A second method involves finding time at the Prime Meridian (zero longitude) by a technique called lunar distance. This required measuring the angle between the moon and a star. At that moment anyone on the surface of the earth who can see the same two bodies will observe the same angle between them after certain routine corrections. The navigator then consults a prepared table of lunar distances and the times at which they will occur. By comparing the corrected lunar distance with the tabulated values, the navigator finds the Greenwich time for that observation. A major problem was that these measurements require greater accuracy than can be obtained on a rolling ship. The observer must be on a stable surface to measure angles.
The British Board of Longitude announced a prize of £20,000 for the person who devised a method that could stand the test of a voyage to the West Indies and back with a maximum error of thirty minutes (0.5°) longitude. This was a princely sum comparable to $4,000,000 today. The membership of the Board consisted of scientists, naval officers, and government officials, plus a group of ex-officio members who acted as advisors to the Board of Longitude. The advisors included the Astronomer Royal, John Flamsteed, the president of the Royal Society, Sir Isaac Newton, and prominent mathematicians from Oxford and Cambridge among others. From the composition of the Board it might be expected that they anticipated an astronomical solution to longitude.
When the Board announced its enticing prize many proposals were submitted including numerous crackpot ideas. Most proposals submitted for the Board’s consideration were variation’s on the lunar distance approach. Although the lunar distance method was complicated and impractical, the use of a clock for finding longitude was deemed impossible for the accuracy required.

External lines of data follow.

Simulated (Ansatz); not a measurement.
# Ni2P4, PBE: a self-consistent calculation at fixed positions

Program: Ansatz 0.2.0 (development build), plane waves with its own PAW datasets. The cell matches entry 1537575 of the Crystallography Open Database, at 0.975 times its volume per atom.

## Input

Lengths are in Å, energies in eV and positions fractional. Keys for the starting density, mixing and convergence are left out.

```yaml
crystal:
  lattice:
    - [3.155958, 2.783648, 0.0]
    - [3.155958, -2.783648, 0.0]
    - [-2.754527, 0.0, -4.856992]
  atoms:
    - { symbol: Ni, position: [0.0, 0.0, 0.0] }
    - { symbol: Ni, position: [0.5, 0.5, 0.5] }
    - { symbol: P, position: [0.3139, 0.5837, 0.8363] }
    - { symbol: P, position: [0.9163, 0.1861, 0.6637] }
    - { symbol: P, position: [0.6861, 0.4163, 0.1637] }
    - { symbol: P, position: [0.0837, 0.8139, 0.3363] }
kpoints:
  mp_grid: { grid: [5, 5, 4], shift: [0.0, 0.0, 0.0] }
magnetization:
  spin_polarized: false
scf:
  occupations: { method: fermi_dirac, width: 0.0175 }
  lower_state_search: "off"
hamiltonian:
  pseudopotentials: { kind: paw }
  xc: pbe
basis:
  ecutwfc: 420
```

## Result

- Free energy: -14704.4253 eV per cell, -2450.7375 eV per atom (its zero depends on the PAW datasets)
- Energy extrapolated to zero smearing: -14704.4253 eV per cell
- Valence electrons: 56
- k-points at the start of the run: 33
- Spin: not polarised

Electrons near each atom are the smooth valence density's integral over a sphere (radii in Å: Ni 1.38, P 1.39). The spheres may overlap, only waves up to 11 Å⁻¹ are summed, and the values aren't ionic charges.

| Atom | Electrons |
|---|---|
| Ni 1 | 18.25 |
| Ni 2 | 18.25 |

This brings us to the third method for finding longitude: the clock. The best clocks of the day were regulated by a pendulum requiring a stable platform and even the most accurate would lose several minutes per day. In 1675 a Dutch astronomer and mathematician, Christiaan Huygens, invented a chronometer regulated by a balance wheel and a spiral spring rather than a pendulum. This innovation became the basis for pocket watches. Huygens tested his invention at sea, but it never achieved the accuracy needed for navigation. Several others attempted to refine the concept but they came to nothing.
Jeremy Thacker developed some important ideas to improve accuracy, such as enclosing the works in a glass vacuum chamber to eliminate changes in atmospheric pressure, a winding mechanism that prevented the clock stopping while being wound, and mounting the instrument on gimbals to reduce the effect of the rolling at sea. Thacker introduced the name “chronometer” to highlight the greater accuracy of his clock. Still it was not accurate enough for navigation. The problem was that temperature changes caused expansion and contraction of every important metal in the clock, causing it to gain and lose depending on air temperature.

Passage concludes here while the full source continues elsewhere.